Bomb threats were called in to 14 Jewish community centers across the United States and Canada on Tuesday, including one in Albuquerque, that prompted an evacuation and a bomb squad investigation.

Jewish Community Center officials in Albuquerque evacuated a total of about 50 people who were in the building and the swimming pool, along with around 100 children who were in the early childhood center, executive director David Simon said.
In Albuquerque and other locations across the country, all the threats were false alarms. No bombs were found at any of the centers.
But the FBI and the U.S. Department of Justice are investigating the disturbing trend for “possible civil rights violations,” according to Frank Fisher, a spokesman for the FBI’s Albuquerque office.
Simon said the center refuses to be intimidated by the calls.
“I view them as cowardly threats. They’re designed to sow fear and disrupt, and we are not giving in to the fear,” he said. “We’re just going to be recommitted to our mission to serve this community.”
Tuesday’s false alarms weren’t the first time this has happened at JCCs across the United States.
Bomb threat calls were put out to 27 JCCs across the country Jan. 18, and 16 centers were targeted Jan. 9, according to David Posner, a director at the JCC Association of North America.
All of them have been false alarms, but both the JCC Association of North America and the Anti-Defamation League are urging caution and are working with law enforcement.
Todd Gutnick, a national spokesman for the Anti-Defamation League, said the organization believes some of the calls are automated.
Simon said Albuquerque staffers were well aware of the national trend and acted quickly when a threatening call came in around 9:20 a.m.
“Unfortunately, we expected our day would come and it turned out to be today,” he said.
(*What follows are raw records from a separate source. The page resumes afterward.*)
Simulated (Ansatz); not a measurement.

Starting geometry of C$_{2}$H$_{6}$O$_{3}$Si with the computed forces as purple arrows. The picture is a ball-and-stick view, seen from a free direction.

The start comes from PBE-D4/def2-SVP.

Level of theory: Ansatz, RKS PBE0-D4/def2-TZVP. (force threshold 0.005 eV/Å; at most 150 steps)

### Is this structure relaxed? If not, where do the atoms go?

The Albuquerque Police Department’s bomb squad arrived in minutes and canvassed the building with bomb-sniffing dogs. They gave the all clear around 11 a.m., and the center reopened.
Tuesday’s threats led to evacuations at JCCs in Long Beach, Calif., La Jolla, Calif., Boulder, Colo., Lake Zurich, Ill., West Orange, N.J., Tenafly, N.J., Albany, N.Y., Syracuse, N.Y., Worcester, Mass., Sylvania, Ohio, Salt Lake City, Milwaukee and London, Ontario, Canada.
Simon said the sentiment behind the calls is nothing new.
“I think it’s part of a growing trend in anti-Semitism around the country,” he said. “We need to fight back against that.”
Other religious groups also have been increasingly targeted. Hate crimes against Muslims increased by 67 percent in 2015 compared to the year before, according to FBI statistics.
President Donald Trump used anti-Muslim rhetoric on the campaign trail last year and recently signed a controversial executive order halting immigration from seven predominantly Muslim countries.
Simon said the Jewish community stands with other targeted groups.
“There’s been more and more hate crimes cropping up. It’s not American,” he said. “We need to fight hate and discrimination wherever we see it. We stand shoulder to shoulder with others who are being targeted.”
Rep. Michelle Lujan Grisham, D-N.M., echoed that sentiment in a statement sent out late Tuesday.
“These cowardly threats have no place in our society,” she said. “It troubles me that so many people are emboldened by the current political climate to target their fellow Americans with hate speech and threats of violence based on their own prejudices and ignorance.”